By Elliott Finebloom

FSU Sports Information

 

            The poet e.e. cummings once wrote `To be nobody but yourself in a world which is doing its best day and night to make you everybody else, means to fight the hardest battle which any human being can fight, and never stop fighting'. If you sit down and talk to Seminole soccer player Colette Swensen you get the feeling fighting that battle isn't hard for her.

            Colette is an individual in a world dominated by team. The senior from Davie, FL is a poet, an amateur singer and a self described `mischievous character'. She stands out among a group of 30 but by being herself she finds a way to bring everyone together, which in the world of athletics is one of the toughest things to do.

            "I enjoy lightening the mood on the team. It seems to make the time we spend together more enjoyable. I learn a lot about people by the way they react to me," said Colette when we sat down to talk. She ended this thought like she did every thought throughout the hour long interview by using the word `period'. "I think by being my crazy self it makes others feel comfortable in being themselves as well. The thing I like about myself is that I don't judge and I accept people for who they are. I like to see people letting their freak flag fly and staying true to themselves. Period."

            Whatever Colette does it seems to work. The true walk-on who has had to fight for everything she has gotten has started just one match in her four year career but that didn't stop Collette from being voted a captain this year. It also didn't stop her from being the only player to win an award at the 2005 soccer banquet.

            Each off-season teams at pretty much every university in America get together to celebrate the past season and hand out accolades. Plaques are handed out for almost everything you can think of. Players are named offensive MVP, defensive MVP, overall MVP, rookie of the year, etc. At the first soccer banquet under new head coach Mark Krikorian, only one award was handed out. The Christy Peacock Award goes to the player that is the hardest worker and most respected member of the team so it may seem odd an individual like Collette Swensen was given that award but it wasn't at all strange to anyone who knows Colette.

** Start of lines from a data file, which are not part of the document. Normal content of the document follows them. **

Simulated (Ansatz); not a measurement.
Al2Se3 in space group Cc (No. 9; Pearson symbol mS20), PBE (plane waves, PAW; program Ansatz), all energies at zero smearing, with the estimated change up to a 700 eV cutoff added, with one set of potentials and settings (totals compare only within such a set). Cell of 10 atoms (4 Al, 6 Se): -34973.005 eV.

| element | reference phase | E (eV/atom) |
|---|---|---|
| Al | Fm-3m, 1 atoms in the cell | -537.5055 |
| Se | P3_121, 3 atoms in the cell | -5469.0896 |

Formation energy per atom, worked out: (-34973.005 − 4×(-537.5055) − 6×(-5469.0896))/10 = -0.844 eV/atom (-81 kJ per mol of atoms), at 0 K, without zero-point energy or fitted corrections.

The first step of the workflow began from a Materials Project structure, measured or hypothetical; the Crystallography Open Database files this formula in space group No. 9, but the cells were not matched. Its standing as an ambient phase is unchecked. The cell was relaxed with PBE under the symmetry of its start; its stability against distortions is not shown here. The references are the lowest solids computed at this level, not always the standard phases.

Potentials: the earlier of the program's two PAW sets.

            "The banquet was a surprise and a half," said Colette when reflecting back on that night. "People always say that it is about the people around them and that was so true of that honor."

            Former assistant coach Mick Statham addressed the room when giving the award to Colette. He talked about how he hoped his daughters grow up to be just a fraction of the person Colette is and the countless hours of work she put in when nobody else was looking. It was a moment that will remain with everyone that was there that day.

            "To hear Mick stand up there and say those things about me was special. He is me, just an older British man," she said with a chuckle. "He said things I would never have expected that just hit a sensitive spot. All eyes were on me. It was kind of funny but it made up for every tough day I ever had.

"My dad always says `just wait for your moment' and that was my moment. I just felt like everyone in that room was genuinely happy for me and felt that I deserved it. That meant more than anything else."

            You won't find one teammate of Colette's who would argue with a single word that was spoken that day. Nobody has ever had anything but admiration for the work ethic Colette has displayed in her four seasons at FSU and nobody begrudges her anything she gets because they all know she deserves every bit of it.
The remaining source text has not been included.